MORE than 150 jobs are at risk at The Royal Shakespeare Company – as it announced the Swan Theatre and The Other Place will remain closed until 2022.
The RSC has begun its formal consultations with staff, trade unions and staff representatives and says there will be a number of redundancies.
While it says the final figure is not known, 158 roles are at risk.
The company said it hopes to reduce the number of people leaving the company to below 90 by redeploying into new roles and offering voluntary redundancies.
This would see a 17 per cent reduction in its workforce.
The consultation is expected to conclude in early December.
It comes as the company announced it is focusing its programming in the Royal Shakespeare Theatre over the next year, where small-scale socially-distanced performances will be held, which can be streamed into homes.
It then hopes to increase audience sizes if social distancing restrictions ease.
The company will also stage free outdoor activities, and plans to reopen West End hit, Matilda The Musical as soon as it is financially viable.
Executive director Catherine Mallyon said: “We remain positive that live theatre will be back in our communities, doing what it does best – entertaining audiences and bringing joy to so many people.
“These are incredibly difficult times for everyone, and for the theatre community they are especially tough. Our live performance sector is experiencing one of the highest levels of loss of work anywhere: the personal impact of this is often devastating – the loss of skilled and talented people permanently from our sector is a very real worry for the future, and the impact on the nation’s economy immense.

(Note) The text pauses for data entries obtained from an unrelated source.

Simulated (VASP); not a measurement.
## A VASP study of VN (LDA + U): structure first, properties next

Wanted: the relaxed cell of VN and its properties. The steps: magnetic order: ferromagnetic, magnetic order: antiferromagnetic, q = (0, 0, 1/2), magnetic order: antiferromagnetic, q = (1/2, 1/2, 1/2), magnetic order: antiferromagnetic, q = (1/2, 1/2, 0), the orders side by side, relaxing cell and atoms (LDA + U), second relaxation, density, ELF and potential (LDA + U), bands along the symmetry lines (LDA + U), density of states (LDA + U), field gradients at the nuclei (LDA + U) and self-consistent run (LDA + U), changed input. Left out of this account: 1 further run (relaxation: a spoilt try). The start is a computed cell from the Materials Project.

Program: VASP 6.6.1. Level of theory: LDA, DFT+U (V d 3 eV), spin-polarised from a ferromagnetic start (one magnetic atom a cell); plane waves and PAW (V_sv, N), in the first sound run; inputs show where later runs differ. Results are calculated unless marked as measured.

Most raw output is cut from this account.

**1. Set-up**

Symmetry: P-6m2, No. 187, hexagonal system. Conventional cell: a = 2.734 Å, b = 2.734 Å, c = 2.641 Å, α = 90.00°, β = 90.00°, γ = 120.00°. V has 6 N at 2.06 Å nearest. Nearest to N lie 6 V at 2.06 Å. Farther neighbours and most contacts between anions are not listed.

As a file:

“We are taking tough decisions to cut costs and make sure we can reopen with confidence. We remain completely committed to a vibrant future for live theatre and to ensuring that right across the country Shakespeare and theatre can be relevant to and enjoyed by all the communities we serve.
“The extraordinary support we continue to see from the company, our members, patrons, sponsors and supporters, alongside the Stratford community is a wonderful thing. It demonstrates the importance placed on theatre in people’s lives, and we thank everybody for their messages, donations, patience and commitment to seeing us reopen again.”